Vaughn and Emil are both leaving in the next month. Vaughn picks and packs and ships orders with Robert, and like Robert, is a master of the medium of cardboard. It’s a cliche to say, in times like this, that somebody is not replaceable, one-of-a-kind, but you have to work here, with Vaughn, to know how true that is about him.
He’s moving back to home state Colorado to work in a family business, but first goes to Japan for a while to work in a program that does organic farming.
Emil, who also goes by Mile—-not Miles—-is our main bike packer and gopher supreme, always doing whatever’s needed, quickly and well. He was a customer here and only 18 years old, when we called him up cold and asked him to work here. It was his first job, which means it is the only job he’s ever had. He has a 54cm AHH that he put 700c wheels on, for some reason, I don’t know. And Albatross bars and a rack, and it looks great. I’m so glad he got a groovy bike out of this. He is only 19, after all, and is a film student, and is going to concentrate full-time on school.
Both Vaughn and Emil are those rare people, so unlike me, who are so mellow and friendly and kind and solicitous of others, that nobody will ever utter an unkind word about them. The thing about Rivendell that makes me the most proud is the people here, and Vaughn and Emil have made work here better for all of us.
It’s often unescapably hot here in the Summer, and olive-oil freezing in the winter.

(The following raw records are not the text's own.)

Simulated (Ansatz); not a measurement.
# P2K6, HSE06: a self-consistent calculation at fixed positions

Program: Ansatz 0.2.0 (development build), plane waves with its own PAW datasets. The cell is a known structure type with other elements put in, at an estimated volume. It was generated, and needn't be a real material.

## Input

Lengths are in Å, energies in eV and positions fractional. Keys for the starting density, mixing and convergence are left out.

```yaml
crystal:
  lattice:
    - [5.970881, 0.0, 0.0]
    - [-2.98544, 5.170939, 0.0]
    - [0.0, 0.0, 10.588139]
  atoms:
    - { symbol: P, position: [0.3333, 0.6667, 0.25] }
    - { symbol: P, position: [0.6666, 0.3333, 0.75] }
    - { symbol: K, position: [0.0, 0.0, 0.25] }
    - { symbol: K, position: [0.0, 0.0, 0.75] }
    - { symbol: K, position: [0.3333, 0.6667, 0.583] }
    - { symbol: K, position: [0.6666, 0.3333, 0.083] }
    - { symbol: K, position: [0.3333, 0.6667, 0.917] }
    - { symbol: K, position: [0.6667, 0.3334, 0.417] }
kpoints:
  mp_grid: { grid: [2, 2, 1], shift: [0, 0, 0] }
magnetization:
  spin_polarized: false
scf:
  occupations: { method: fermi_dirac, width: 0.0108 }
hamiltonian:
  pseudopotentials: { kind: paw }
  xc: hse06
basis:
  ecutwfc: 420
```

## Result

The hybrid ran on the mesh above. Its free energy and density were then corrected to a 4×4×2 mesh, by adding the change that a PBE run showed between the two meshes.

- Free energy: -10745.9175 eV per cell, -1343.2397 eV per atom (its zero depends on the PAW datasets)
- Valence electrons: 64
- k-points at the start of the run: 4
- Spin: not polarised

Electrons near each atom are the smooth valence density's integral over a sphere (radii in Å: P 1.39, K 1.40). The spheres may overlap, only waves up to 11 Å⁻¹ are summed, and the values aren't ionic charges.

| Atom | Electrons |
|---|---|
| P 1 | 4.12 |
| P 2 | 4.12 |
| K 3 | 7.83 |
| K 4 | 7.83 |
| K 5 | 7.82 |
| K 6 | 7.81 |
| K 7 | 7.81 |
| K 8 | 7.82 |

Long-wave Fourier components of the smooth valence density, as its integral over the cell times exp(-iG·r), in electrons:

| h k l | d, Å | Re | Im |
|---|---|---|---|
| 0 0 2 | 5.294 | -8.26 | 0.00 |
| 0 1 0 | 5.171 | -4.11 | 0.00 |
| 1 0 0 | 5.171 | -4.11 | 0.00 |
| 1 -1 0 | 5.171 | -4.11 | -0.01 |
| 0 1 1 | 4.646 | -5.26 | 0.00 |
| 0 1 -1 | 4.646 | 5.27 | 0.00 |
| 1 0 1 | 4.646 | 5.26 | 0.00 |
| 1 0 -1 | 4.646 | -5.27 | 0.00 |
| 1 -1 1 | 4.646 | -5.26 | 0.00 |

We have beautiful bikes (meaning, at least, that I likem), but the amenities are few, and it’s not the kind of workplace one can show off to one’s relatives with pride. It’s a big cheap building, as unimpressive as it gets. Having Vaughn and Emil here, seeing them so much, working with them, makes up for that so, so much, for all of us.
They probably weigh 250 pounds combined, but will leave two huge holes to fill.